After reading the tutorials as well as the documentation, I thought I know how to train, encode, and decode a sentence using BPE. But when I test it, the tokens of the sample sentence are all put together without any space.
Here’s the code that I have:
import sys
from datasets import load_dataset
from tokenizers import (
models,
normalizers,
pre_tokenizers,
processors,
trainers,
Tokenizer,
decoders,
)
def batch_iterator(dataset, batch_size=1000):
for i in range(0, len(dataset), batch_size):
yield dataset[i : i + batch_size]["text"]
dataset = load_dataset("wikitext", "wikitext-103-raw-v1", split="test")
tokenizer = Tokenizer(models.BPE(unk_token="[UNK]"))
tokenizer.normalizer = normalizers.NFKC()
tokenizer.pre_tokenizer = pre_tokenizers.Whitespace()
trainer = trainers.BpeTrainer(vocab_size=100, special_tokens=["[UNK]"])
tokenizer.train_from_iterator(batch_iterator(dataset), trainer=trainer, length=len(dataset))

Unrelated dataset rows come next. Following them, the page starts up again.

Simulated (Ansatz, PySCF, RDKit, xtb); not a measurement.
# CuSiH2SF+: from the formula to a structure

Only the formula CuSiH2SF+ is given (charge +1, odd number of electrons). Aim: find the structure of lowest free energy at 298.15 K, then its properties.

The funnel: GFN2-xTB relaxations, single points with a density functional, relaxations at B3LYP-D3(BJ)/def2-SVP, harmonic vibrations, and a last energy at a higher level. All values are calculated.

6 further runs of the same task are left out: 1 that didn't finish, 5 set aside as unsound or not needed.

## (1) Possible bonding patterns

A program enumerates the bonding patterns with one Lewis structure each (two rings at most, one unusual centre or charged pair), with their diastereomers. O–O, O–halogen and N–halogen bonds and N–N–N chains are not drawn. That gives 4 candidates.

tokenizer.decoder = decoders.BPEDecoder()
encoding = tokenizer.encode("A sample sentence")
print(encoding.tokens)
print(tokenizer.decode(encoding.ids))
This code prints:
['A', 's', 'a', 'm', 'p', 'l', 'e', 's', 'e', 'n', 't', 'e', 'n', 'c', 'e']
Asamplesentence
At this point, I don’t care about the printed tokens (even though the individual characters are a bit concerning). My question is why the decoded version is missing spaces? Am I using a wrong decoder? If I am, then what is the right decode for BPE?